From that day until 1972, this tower was home to just two stations: WHDH-TV and WHDH-FM 94.5, later WCOZ. (The FM had been on the air since 1948, transmitting from the old John Hancock building in the Back Bay.)

And then, on March 19, 1972, WHDH-TV lost its fight to keep its license (a story documented extensively elsewhere). The Herald-Traveler had to give up the channel 5 license, but it was under no obligation to sell any of its facilities to the new channel 5, Boston Broadcasters' WCVB. So WCVB was forced to find new studios (in a converted International Harvester dealership just across 128 from here) and a new transmitter site (sharing an antenna with WBZ-TV at its Needham tower), and the old WHDH-TV tower was ready for a new life.

With Boston's TV stations already accommodated at other locations (the candelabra, which had gone up in 1971, took care of UHF needs for many years), the future was in FM - and so it was that this tower became "FM128", a new home for many FM stations that had been at lower and less-desirable locations around the city. (WCOZ, which remained on the tower after its former TV sister went away, ended up in the hands of Sconnix Broadcasting, hence the "Sconnix Tower" name that was also in use here in the seventies and eighties.)

During those years, WVBF (105.7) moved in from Framingham, WBOS-FM (92.9) from the candelabra, WBUR (90.9) from the Boston University Law School building on Commonwealth Avenue, WJIB (96.9) from the candelabra (where it had moved after relocating from its original site, Zion Hill in Woburn), WROR (98.5) from the channel 7 tower nearby, WCRB (102.5) from the nearby WBZ-TV tower in Needham and WEEI-FM (103.3) from its original tower in Malden.

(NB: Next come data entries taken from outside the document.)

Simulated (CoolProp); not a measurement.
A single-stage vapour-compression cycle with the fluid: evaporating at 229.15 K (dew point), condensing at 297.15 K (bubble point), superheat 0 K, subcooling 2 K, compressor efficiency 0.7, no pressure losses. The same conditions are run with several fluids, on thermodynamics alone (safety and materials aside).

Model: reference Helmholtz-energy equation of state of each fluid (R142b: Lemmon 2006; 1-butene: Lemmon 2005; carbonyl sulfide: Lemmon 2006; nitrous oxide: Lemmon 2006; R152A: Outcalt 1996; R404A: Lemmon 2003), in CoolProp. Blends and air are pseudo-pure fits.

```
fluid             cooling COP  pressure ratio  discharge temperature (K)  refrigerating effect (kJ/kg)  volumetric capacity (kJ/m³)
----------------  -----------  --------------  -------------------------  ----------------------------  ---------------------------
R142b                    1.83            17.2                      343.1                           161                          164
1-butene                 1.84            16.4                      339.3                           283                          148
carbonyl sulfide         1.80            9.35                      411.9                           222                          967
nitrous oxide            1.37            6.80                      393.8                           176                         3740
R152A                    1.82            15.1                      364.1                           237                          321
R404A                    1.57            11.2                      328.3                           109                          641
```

In the years since we last featured this site, the "FM 128" moniker has become increasingly inaccurate, which may explain why it's known lately as the "American Tower" or "Chestnut Street," too. That's because recent years have found several FMs moving away from here, and TV coming back after a decades-long absence. That new structure added to the front of the old WHDH-TV building is home to one of the new DTV signals at the site, WMFP (RF 18/virtual 62), which moved its DTV signal here after operating in analog from the One Beacon Street skyscraper in downtown Boston.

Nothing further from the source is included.